ZMQ Architecture for task handling

Introduction

The ZMQ architecture implemented in beat.core is based on the Majordomo Protocol as described in the ZeroMQ book.

There are however some subtle differences:

  • We have one client: the scheduler

  • We have unique workers

  • We currently don’t have “system commands”

Due to these differences and their implementation, the protocol has been renamed: “BEAT Computation Protocol” or BCP for short.

The system is based on these three components:

  • The client

  • The broker

  • The worker(s)

In BEAT, the client will be the scheduler which will send the tasks to the broker which will be responsible for forwarding them to the appropriate worker requested by the scheduler.

Once the task has been completed, the worker will send back a message to the scheduler through the broker.

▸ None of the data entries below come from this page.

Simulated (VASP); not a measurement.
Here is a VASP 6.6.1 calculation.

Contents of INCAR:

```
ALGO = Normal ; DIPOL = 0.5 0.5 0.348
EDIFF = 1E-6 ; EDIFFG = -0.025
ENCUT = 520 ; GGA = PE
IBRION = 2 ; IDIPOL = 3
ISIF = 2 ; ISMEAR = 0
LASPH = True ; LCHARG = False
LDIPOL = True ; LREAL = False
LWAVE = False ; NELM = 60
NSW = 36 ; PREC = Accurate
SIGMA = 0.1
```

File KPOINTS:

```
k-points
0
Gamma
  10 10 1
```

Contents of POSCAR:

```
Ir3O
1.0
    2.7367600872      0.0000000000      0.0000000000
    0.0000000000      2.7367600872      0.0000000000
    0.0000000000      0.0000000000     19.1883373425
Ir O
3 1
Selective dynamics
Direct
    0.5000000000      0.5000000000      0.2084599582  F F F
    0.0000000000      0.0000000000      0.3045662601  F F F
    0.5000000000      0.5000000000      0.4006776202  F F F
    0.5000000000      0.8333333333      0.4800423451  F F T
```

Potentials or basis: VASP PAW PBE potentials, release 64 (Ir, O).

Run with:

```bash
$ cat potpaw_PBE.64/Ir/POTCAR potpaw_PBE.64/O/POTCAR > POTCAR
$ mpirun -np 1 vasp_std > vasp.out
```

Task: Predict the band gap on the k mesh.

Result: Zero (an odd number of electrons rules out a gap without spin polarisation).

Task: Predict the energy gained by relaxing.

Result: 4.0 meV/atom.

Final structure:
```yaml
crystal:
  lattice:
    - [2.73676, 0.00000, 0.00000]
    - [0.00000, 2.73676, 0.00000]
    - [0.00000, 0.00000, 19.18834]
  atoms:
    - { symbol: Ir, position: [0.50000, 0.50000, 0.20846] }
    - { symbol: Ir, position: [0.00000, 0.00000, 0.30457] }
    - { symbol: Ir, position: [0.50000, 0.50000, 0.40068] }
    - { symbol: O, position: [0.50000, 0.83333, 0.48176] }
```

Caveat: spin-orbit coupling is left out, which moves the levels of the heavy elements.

The whole messaging system is asynchronous except when starting an actual task. The worker will send back a confirmation as soon as the runner was properly started.

Why this design ?

The original design was a bit simpler:

  • One scheduler

  • Many workers

The scheduler was responsible for both task scheduling and worker communication handling. One issue that arose from time to time was that with very low volume of network activity, the connection between one or more workers and the scheduler would get cut and nobody would notice. The result was that new tasks would be sent but silently dropped and thus experiment would stay in a running state while not doing anything. And if canceled, the state would stay in canceling as again the command would be silently dropped.

Thus the rational behind choosing this new design was to avoid these connection loss and therefore platform paralysis.

Now, the broker and the workers implement a bidirectional heartbeat. This has a twofold benefit:

  • The heartbeat itself should generate enough network activity to avoid the connection to be cut.

  • If a worker goes missing, it will be detected by the broker that will act as configured to.

BCP Schema

The figure below shows how the system is working.

                             --------------
                             |            |
                             |   client   |
                             |            |
                             --------------
                                   |
                             --------------
                             |            |
                             |   broker   |
                             |            |
                             --------------
                               |  |  |  |
                               |  |  |  |
       /----------------------/   |  |  \-----------------------\
       |                          |  |                          |
       |                  /-------/  \-------\                  |
       |                  |                  |                  |
---------------    ---------------    ---------------    ---------------
|             |    |             |    |             |    |             |
|   worker1   |    |   worker2   |    |   worker3   |    |   worker4   |
|             |    |             |    |             |    |             |
---------------    ---------------    ---------------    ---------------